Regarding the electric pump, there are horsepower gains to be had... The parasitic loss due to turning a mechanical water pump is significantly greater than the parasitic loss due to generating the electricity needed to turn the electric pump. It's the exact same benefit derived from electric cooling fans, and on newer cars, electric power steering. Even as inefficient as electric motors can be, it's still less parasitic power loss than a mechanical setup.

My question would be: if you could replace the mechanical pump with an electric one, how would you route the belt around the accessories to compensate for the water pump pulley no longer being there? Seems like there might not be enough contact area on the crank pulley after that... Just something to think about if you ever got to that point.

It's going to take a paritcular flow rate through the engine to prevent hot-spots in the heads/combustion chambers. Drop below that threshold, and the coolant will begin to boil locally, and that's not good... Keeping the flow rate up with an electric pump won't decrease the coolant temp, but it will prevent increases in the temp.

Also, Al, the temp increase at idle should be expected... It's not necessarily a bad thing. Because the coolant is moving through the head more slowly, it's absorbing more heat from the head. As it flows past the thermostat housing (where the sensors are located), the coolant is hotter, yes. But that doesn't mean it's hurting the engine. You're still well below the boiling point for the system, and it's not likely the engine is running significantly different.

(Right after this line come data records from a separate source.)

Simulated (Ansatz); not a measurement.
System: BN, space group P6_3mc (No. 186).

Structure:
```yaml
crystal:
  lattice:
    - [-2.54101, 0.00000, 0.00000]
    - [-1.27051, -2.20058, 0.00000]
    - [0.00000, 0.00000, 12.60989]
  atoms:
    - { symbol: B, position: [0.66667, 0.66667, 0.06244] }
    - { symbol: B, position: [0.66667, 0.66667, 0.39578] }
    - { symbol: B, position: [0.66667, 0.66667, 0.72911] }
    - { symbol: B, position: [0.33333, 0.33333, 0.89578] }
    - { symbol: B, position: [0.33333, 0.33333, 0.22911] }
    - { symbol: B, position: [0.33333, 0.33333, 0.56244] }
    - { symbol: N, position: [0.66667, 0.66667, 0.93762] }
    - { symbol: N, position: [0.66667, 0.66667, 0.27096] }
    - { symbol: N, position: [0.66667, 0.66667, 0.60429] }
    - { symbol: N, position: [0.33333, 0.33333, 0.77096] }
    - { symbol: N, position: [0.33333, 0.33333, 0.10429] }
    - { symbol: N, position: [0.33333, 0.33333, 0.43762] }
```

The UD pulley is still providing enough coolant flow to keep the engine cooled at freeway speeds, as evidence by the solid 190 degree temp on the freeway.

Where you'd probably see a difference would be in the spark trim... If your scanner can monitor it, if the heads/combustion chamber are, in fact, running hotter, the engine won't be able to dial in as much spark advance as when it's cooler because of the detonation caused by the hot-spots. If the spark advance (under load, of course, so like leaving a stop light) is close to the same as with the stock pulley on it, and you're not seeing any significant performance loss off-idle, I wouldn't worry about it.

Now, all that being said, running near WOT, up a grade, pulling a trailer, the UD pulley may not be able to provide enough flow, and the temps might begin to rise beyond the heat carrying capacity of the system. If you think of it as an equation, the amount of heat the system can remove from the system always needs to be greater than the heat put into the system. (otherwise, it'll boil over). If the heat you're putting in can be carried away, you're fine. But the maximum heat put into it isn't going to be at idle... it'll be WOT, AC running, trans fluid warming up, 105 degrees, humid, running up-hill. The engineers design, test, and re-test the system for those operating conditions. That results in a vehicle that's got a massive cooling capacity at idle, but not so great of a margin under the worst-case conditions. Yes, it'll be over-cooled at idle, or at 20-30% power on the freeway, but it'll still be overcooled under the worst case scenario too.

Make sense? I'm rambling... sorry... just some food for thought.